Piedmont Hydro Technologies, LLC considers hydropower to be a renewable source of energy. No fuel, including water, is consumed to make hydropower. All hydro requires is water flowing through a turbine to make electricity; only energy is removed from the water (that, and trash from the river that could clog up or damage the turbines). Water exits a hydropower facility slower and cleaner, but otherwise unaltered.  There are no significant changes to temperature, pH, or dissolved oxygen due to water passing through the turbine.

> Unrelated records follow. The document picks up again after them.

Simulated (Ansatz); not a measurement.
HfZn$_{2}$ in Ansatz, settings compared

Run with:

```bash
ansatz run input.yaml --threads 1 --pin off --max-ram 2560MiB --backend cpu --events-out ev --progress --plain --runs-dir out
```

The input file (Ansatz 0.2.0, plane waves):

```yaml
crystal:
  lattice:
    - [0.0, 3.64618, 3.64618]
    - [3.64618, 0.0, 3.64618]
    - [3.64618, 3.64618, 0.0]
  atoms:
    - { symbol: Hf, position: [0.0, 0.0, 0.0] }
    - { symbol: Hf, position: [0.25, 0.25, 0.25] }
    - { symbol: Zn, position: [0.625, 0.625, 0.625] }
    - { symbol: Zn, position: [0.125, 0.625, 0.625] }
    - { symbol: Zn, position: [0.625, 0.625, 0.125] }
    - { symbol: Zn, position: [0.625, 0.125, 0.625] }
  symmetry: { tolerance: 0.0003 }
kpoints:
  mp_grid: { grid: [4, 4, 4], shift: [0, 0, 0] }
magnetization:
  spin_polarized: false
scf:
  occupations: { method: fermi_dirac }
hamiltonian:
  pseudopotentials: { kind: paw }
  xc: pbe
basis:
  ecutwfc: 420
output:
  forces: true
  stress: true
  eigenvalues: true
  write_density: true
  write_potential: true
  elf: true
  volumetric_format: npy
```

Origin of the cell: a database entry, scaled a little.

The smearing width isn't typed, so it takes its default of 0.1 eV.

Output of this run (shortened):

Energy that would have otherwise been wasted by tumbling down the riverbed is instead turned into clean electric power; electricity produced with zero emissions. That power would otherwise have to have been produced by other methods. In the U.S., that likely means burning fossil fuels, a process that produces environmentally harmful by-products. (Fossil fuels provide about 81% of all the energy  consumed in the United States.) (Source:
http://www.eia.gov/)

Reduction of Greenhouse Gases

For example, a 1 MW (1000 kW) hydropower plant, operating at a 50% plant factor (a reasonable assumption, although many plants, if sized correctly, have a much higher plant factor), would produce 4.38 GWh (4,380,000 kWh) of green energy in a year. This is enough energy to power roughly 400 average U.S. homes.
(Source: http://www.eia.gov/)

In order to produce this much electricity, 3,547,800 pounds of coal would have to be burned. Burning this much coal produces the following greenhouse gases and pollutants:

CO2 - 9,110,400 pounds of CO2 per year
NOx - 11,388 pounds of NOx per year
SO2 - 28470 pounds of SO2 per year

Or, this annual reduction in CO2 emissions is equivalent to 700,800 trees planted, 11,095,295 miles not driven, or 269,985 days not driven in a year.

(Source: http://www.ncgreenpower.com/elements/pdfs/Calculator%20Methodology.pdf)

Hydro in the US

Unlike some parts of the world, the United States cannot meet its entire energy demand with hydropower. The US does not have enough suitable hydro resources, and we choose not to use some resources for other environmental reasons. However, PHT believes that hydropower is an important part of the energy mix. Most of PHTs projects are for upgrades to existing plants, or new facilities at existing dams.  There are many, many thousands of existing dams in the US that are either unpowered, or need aging equipment replaced to bring the facility back online, or to make more power by using modern technology to more efficiently use the resource already in place.

In the United States, hydropower produces more renewable electricity than all other renewable sources combined. Renewable sources account for about 9% of US energy consumption; 7% is provided by hydropower. (All other renewable sources, including wind and solar, provide 2% of US energy consumption).(Source: http://www.eia.gov/)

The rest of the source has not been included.